On Fri, Apr 1, 2022 at 2:04 AM Thomas Munro <thomas.munro@gmail.com> wrote:
> The v1-0003 patch introduced smgropen_cond() to avoid the problem of
> IssuePendingWritebacks(), which does desynchronised smgropen() calls
> and could open files after the barrier but just before they are
> unlinked. Makes sense, but...
>
> 1. For that to actually work, we'd better call smgrcloseall() when
> PROCSIGNAL_BARRIER_SMGRRELEASE is handled; currently it only calls
> closeAllVds(). Here's a patch for that. But...
What if we instead changed our approach to fixing
IssuePendingWritebacks()? Design sketch:
1. We add a new flag, bool smgr_zonk, to SmgrRelationData. Initially it's false.
2. Receipt of PROCSIGNAL_BARRIER_SMGRRELEASE sets smgr_zonk to true.

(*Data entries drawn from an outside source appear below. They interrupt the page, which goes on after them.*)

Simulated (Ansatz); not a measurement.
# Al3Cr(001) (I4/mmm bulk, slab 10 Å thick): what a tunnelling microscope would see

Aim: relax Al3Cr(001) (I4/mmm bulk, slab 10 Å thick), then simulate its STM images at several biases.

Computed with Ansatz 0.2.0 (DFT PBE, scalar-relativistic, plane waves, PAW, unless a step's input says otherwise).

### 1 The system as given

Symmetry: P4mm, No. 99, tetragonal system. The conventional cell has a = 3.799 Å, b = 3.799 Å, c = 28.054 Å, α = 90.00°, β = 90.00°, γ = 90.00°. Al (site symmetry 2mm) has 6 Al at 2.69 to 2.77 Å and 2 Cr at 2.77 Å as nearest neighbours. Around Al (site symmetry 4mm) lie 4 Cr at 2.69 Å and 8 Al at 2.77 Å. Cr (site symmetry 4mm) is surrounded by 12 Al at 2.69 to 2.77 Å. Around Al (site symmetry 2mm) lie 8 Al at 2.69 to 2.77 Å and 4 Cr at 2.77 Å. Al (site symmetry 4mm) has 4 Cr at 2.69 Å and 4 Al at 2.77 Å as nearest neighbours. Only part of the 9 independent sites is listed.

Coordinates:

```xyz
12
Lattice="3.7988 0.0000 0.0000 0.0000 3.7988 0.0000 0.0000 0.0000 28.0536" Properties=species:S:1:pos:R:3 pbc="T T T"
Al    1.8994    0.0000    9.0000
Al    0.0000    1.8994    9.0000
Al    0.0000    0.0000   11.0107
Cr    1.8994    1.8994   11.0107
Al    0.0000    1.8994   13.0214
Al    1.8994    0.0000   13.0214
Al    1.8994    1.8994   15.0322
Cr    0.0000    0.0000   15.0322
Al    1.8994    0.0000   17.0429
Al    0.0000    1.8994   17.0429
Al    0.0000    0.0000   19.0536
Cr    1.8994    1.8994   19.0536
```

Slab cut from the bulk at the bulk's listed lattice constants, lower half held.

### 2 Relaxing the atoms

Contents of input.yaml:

3. If you want, you can set it back to false any time you access the
smgr while holding a relation lock.
4. IssuePendingWritebacks() uses smgropen_cond(), as today, but that
function now refuses either to create a new smgr or to return one
where smgr_zonk is true.
I think this would be sufficient to guarantee that we never try to
write back to a relfilenode if we haven't had a lock on it since the
last PROCSIGNAL_BARRIER_SMGRRELEASE, which I think is the invariant we
need here?
My thinking here is that it's a lot easier to get away with marking
the content of a data structure invalid than it is to get away with
invalidating pointers to that data structure. If we can tinker with
the design so that the SMgrRelationData doesn't actually go away but
just gets a little bit more thoroughly invalidated, we could avoid
having to audit the entire code base for code that keeps smgr handles
around longer than would be possible with the design you demonstrate
here.
--
Robert Haas
EDB: http://www.enterprisedb.com